Prelude Clouds by Elizabeth Harley
In this time of continuing insecurity and social upheaval,
When most of us are unable to meet in person,
I invite you into this time of online worship.
For this short space of time,
Let us put our worldly cares aside,
Close our eyes and imagine ourselves
To be in our places of worship,
Surrounded by members of our beloved community,
And be together, if only virtually,
At this one time.
Chalice Lighting (you may wish to light a candle in your own home at this point. I will be lighting my chalice for worship at 11.00 am on Sunday morning) Words by Linda Hart.
We light this chalice as a symbol of the spark of life which abides within us and around us.
May it be as a light in a dark night, a light in a window that welcomes the weary traveller home.
May it be as a light in the hand of a trusted friend, that guides us along the path.
May it be as the light in the face of one we love, bright with joy.
Opening Prayer by Cliff Reed (adapted)
Spirit of wonder – open our eyes
and minds and souls to the miracle
of the natural, the material
and the everyday.
Spirit of wisdom – open our spirits
to the depths and dimensions of reality,
may we realise that there are many ways
of being real.
Spirit of truth – open our consciousness
to your infinite manifestations,
your numberless incarnations, lead us through
reason and experience to enlightenment.
Spirit of unity – creator, mover, healer:
make us whole, at one with ourselves,
our world and you.
Story Look Higher by Anne Bowman from Rejoice Together collected by Helen R. Pickett
Two travellers on their way to Japan were standing at the rail of the ship, looking out upon the vast open sea. After but a few moments, one of the men turned about and walked away, disappointment written on his countenance. Throughout the day, the man returned to the deck rail and then turned his back upon the scene, each time appearing more disconsolate than before.
Finally, the second traveller, who had remained at the rail, felt compelled to ask his fellow traveller what it was that made him so downcast on what was evidently a pleasure trip. The first man replied that he had been told that at this point of the voyage he would be able to see Mount Fuji rising in the distance. However, the haze over the water was apparently not going to lift, depriving him of a sight that he had so long anticipated.

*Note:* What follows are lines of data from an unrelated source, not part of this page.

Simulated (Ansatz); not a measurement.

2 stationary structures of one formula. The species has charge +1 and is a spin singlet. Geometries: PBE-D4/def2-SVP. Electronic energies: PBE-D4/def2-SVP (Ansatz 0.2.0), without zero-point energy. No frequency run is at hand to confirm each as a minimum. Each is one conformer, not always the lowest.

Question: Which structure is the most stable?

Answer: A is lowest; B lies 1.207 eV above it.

Taking him by the arm, his shipmate led the man back to the rail of the ship, and said quietly, “Look higher.” The traveller, raising his eyes above the haze, saw, in all its beauty and majesty, the great mountain peak.
Alternative Lord’s Prayer
Spirit of Life and Love, here and everywhere,
May we be aware of your presence in our lives.
May our world be blessed.
May our daily needs be met,
And may our shortcomings be forgiven,
As we forgive those of others.
Give us the strength to resist wrong-doing,
The inspiration and guidance to do right,
And the wisdom to know the difference.
We are your hands in the world; help us to grow.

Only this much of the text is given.